As part of the settlement, Fournier and Greenbrook Holdings will pay $100,000 in penalties to the NYC Department of Housing Preservation and Development and will give a $7,500 credit to every current tenant who moved into ten of their worst buildings on or before July 1, 2021.

Fournier and Greenbrook Holdings will also be forced to hire external monitors to oversee construction activity and compliance within their buildings, and correct hundreds of violations across 22 of their most appaling buildings within 60 days.
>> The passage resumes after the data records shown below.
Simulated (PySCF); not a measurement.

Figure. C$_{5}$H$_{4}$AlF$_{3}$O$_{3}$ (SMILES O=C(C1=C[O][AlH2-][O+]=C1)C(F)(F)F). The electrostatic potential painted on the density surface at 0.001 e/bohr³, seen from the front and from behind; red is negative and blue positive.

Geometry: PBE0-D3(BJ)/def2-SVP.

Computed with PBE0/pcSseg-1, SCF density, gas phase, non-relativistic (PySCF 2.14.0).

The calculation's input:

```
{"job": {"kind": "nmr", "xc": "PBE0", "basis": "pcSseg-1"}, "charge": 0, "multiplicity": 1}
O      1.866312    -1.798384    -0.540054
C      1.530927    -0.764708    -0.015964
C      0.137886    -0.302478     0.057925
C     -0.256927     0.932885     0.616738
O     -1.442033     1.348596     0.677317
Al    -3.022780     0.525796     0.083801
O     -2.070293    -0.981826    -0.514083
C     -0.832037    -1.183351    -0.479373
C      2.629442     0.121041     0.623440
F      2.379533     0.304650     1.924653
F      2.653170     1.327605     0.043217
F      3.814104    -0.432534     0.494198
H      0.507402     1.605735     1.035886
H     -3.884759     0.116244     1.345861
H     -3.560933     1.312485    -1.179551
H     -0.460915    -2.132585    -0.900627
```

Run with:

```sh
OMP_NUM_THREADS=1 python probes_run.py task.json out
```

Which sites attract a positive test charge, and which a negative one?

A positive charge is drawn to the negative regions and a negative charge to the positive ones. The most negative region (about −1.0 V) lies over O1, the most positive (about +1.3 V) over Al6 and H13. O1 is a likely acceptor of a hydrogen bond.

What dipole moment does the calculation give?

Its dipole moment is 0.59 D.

“In addition to the hundreds of egregious violations of city tenant protection laws, Fournier and Greenbrook failed to register rent stabilized units with HCR, a lawful requirement of all owners of rent regulated apartments in the city of New York which serves to protect tenants from illegal rent hikes and harassment designed to displace them,” said New York State Homes and Community Renewal Commissioner RuthAnne Visnauskas.

“Today’s settlement sends a clear message to property owners inclined to flout regulations designed to protect affordable rental housing units that the State will not stand idly by as they do so,” Visnauskas continued. “We are grateful to our partners in the Task Force for our ongoing collaboration that yields such valuable outcomes for vulnerable tenants in New York. Since the creation of the State’s TPU, the unit’s audit, investigative, and enforcement activities have recaptured and registered over 95,000 improperly deregulated apartments and proactively recovered approximately $6.6 million in overcharged rent for tenants unaware they were being unlawfully overcharged.”

Fournier and Greenbrook Holdings were accused of forcing their tenants to live in dangerous living conditions, including illegal construction and frequent interruption of gas, heat, and water.

Starting in 2019, Greenbrook has been busy purchasing properties and immediately beginning significant construction projects, including dangerous working conditions, unpermitted construction, harassment of tenants, lack of regular maintenance and repairs, and failure to comply with rent regulation requirements, according to the Task Force.

The Task Force initiated its investigation after it received multiple complaints from tenants about Greenbrook’s management practices and began its first litigation in December 2020.

From there the investigation expanded to reveal many more illegal and unsafe construction projects without permits, which often left tenants without heat, water or gas. The Task Force ultimately found more than 1,200 open HPD violations and 700 Department of Buildings violations in Greenbrook’s buildings.

Those violations included things like unsafe or exposed electrical wiring, leaky roofs, lack of cooking gas, pest nuisances, missing or defective smoke and carbon dioxide detectors, and construction work without a permit.